Field notes for the Databricks Certified Spark Developer Exam

Pic courtesy — Canva

Certifications look amazing in your profiles and resumes, isn’t it. And trust me, a Google search can present you thousands of pages/blogs/git pages/articles on how to get the best results. Of course — then there are the infamous “dumps” — now available with lot of top learning websites — which is what many would consider as Bible instead of going through the pains of books and documentations.

However! there is no better way to prepare for a certification than practice and practice and practice harder. Practice makes us learn faster. When I started learning Spark from a Python Pandas background, I felt dizzy — so much to think about with DataFrames? Seriously? But then I realized the beauty when I could finish a job for a 7M dataset in 10 mins just by changing a parameter or two in Spark — while Pandas crashed. Big Data after all. Practice made me confident.
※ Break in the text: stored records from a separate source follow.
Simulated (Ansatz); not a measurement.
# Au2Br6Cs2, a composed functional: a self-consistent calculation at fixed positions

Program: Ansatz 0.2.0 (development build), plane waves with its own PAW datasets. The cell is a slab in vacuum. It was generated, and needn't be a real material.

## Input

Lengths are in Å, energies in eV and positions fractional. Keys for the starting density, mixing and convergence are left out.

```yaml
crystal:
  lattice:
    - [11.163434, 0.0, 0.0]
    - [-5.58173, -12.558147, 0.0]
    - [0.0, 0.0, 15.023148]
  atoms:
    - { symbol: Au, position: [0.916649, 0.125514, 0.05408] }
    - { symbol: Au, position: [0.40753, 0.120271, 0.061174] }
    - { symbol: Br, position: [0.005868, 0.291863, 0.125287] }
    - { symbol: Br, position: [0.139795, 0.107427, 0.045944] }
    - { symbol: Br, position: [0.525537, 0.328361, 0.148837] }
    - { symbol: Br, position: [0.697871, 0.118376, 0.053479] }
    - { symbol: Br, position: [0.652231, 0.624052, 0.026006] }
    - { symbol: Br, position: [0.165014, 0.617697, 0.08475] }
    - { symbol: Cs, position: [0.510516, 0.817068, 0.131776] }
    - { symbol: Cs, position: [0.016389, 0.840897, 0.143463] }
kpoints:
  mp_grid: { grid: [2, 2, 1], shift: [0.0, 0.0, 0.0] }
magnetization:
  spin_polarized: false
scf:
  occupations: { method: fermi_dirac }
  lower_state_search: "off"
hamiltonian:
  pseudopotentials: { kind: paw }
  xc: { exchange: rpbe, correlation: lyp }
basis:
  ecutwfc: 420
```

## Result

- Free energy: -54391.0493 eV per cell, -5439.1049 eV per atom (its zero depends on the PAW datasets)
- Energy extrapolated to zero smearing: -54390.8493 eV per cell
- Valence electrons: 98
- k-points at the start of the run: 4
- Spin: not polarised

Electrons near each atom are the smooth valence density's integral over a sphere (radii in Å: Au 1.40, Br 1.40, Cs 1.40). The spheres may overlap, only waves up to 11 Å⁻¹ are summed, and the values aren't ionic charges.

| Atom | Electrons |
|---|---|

But along with practice, there is always a need to know “what should I know” or “how much should I know” — and that would lead you naturally to “how do I know”

So here are some notes on the Databricks Certified Spark Developer exam which may help aspirants to some extent along with the practice. I know this is one of thousands available, but I hope it may help someone in need.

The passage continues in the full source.